I wasn’t sure whether to write a “My Favorite Christmas Movies” post, a “My Favorite Christmas Movie” post or just a “Christmas Movies” post. Finally I realized that I really just wanted to write about It’s a Wonderful Life, and since there was no point in needlessly qualifying it, I might as well give it a full “My Favorite Movie” treatment.
I played an anarchist for my voting post, a fascist for my Fort Apache post, I’ll go ahead and play the sentimentalist here…it’s the Christmas season after all! So while I might normally pretend to worship death and all that is unholy, I’ll go ahead and own up to loving It’s a Wonderful Life. The movie is just that good.
There are few movies that hold up to repeat viewings quite so well as It’s a Wonderful Life. I mean, I’ve been watching this movie every Christmas for as long as I can remember and I never fail to get sucked right back in as soon as it starts. Like My Darling Clementine, Casablanca, Red River and other such superlative examples of the peak of American Hollywood cinema, It’s a Wonderful Life is full of scenes that stick with you long after the movie is over, waiting to return like an old friend with each repeat viewing. Throwing rocks at the old house, the phone call kiss, the bank run, the meltdown, the list could go on and on, It’s a Wonderful Life is just pure cinema.
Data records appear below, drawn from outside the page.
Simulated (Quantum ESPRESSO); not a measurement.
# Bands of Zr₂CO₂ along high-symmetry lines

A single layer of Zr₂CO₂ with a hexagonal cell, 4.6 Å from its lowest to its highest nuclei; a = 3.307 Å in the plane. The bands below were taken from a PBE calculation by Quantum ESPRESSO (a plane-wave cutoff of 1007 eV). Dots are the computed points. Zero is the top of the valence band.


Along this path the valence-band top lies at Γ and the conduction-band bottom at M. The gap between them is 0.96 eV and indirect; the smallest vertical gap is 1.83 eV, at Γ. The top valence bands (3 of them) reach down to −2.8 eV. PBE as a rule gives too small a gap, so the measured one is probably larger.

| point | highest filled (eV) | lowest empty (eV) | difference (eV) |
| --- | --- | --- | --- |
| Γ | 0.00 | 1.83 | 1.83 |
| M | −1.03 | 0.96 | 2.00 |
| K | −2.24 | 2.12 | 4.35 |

However, no truly great movie is merely a collection of great scenes (no matter what Howard Hawks said on the subject), the real power of It’s a Wonderful Life goes far deeper. Capra has pulled off a seemingly impossible task here in making what should by all rights be a corny, moralizing cheesefest into a powerful film that avoids every pitfall and snare that by all rights should have hamstrung a movie like this from the start.
The fact that Frank Capra directed this film makes it even more amazing since before he made It’s a Wonderful Life, he was coming off of the cheesefests (not counting the dark edged (though uneven) Arsenic and Old Lace): Meet John Doe (good till he ruins it), Mr. Smith Goes to Washington (a cheesefest, but I still love it) and You Can’t Take it With You (bile inducing). Capra was always capable of making great films (It Happened One Night is another favorite of mine and Mr. Deeds Goes to Town is also awesome), but it seemed that as his career went on the heavy handed moralizing and corniness all started to get laid on a bit thick.
So why did It’s a Wonderful Life work so well? It is after all the story of (spoiler alert) a man who just tries to do the right thing his whole life until he loses faith and a fucking ANGEL comes down to show him the value of living a life to help others. I think it works because Capra doesn’t try to candy coat things. In his earlier movies he would drive his point home until it hurt (or at least until you caught yourself rolling your eyes) abandoning realism for heavy handed scenes of his “do no wrong” protagonist showing everyone the right way to live till you just want to punch him. It’s a Wonderful Life still ends happily ever after with the “good man” winning, but it is a much more realistic movie, even a somewhat dark movie.
It was this “darkness” that helped It’s a Wonderful Life win the “Kumite” I had last year in this blog, and I really think it is part of what makes this movie such a masterpiece. For all its “feel-good” reputation, this was the movie that showed Jimmy Stewart could have a dark edge (something his later directors like Mann and Hitchcock capitalized on). Scratch beneath the surface and there is the feeling that while George Bailey wins in the end, it was touch and go there for a while and that is just the way it will always be taking his road.
Nobody can make the kind of decisions George Bailey makes without regrets. As the film starts he has his whole life planned out and with each setback, each disaster that only he can fix, you see his hopes and dreams slowly fading away. He doesn’t get to travel, he doesn’t go to college, he finds himself stuck in a business he never intended to be in and the whole time the world never seems to let up.
It’s no wonder he ends up having a meltdown, he has had a lifetime of resentment and frustration pushed beneath the surface in the name of “doing the right thing”. It would make anyone question whether it was worth it. In the end, George Bailey discovers that it was in fact worth it and you know what? I don’t care if it’s a sappy message, but George Bailey did have a good life, and no matter who gets him to realize that (angels included).
So many people hang on to their regrets, their preconceived notions of what success means to them, their hopes and dreams of what will truly make them happy without ever stopping to examine their current lives, to reevaluate their expectations with the hindsight of experience. Success can only truly be measured in one’s own eyes, and by the end of It’s a Wonderful Life, George Bailey discovers he wouldn’t trade places with all the Sam Wainwrights and Harry Baileys in the world.
This is a movie about seeing past one’s expectations. It is a movie about the value of friends, family and human closeness. And most of all it is a movie about George Bailey (no paper doll representative of some idealized form of humanity, but a real person) opening his eyes and seeing his life for what it truly was: Wonderful.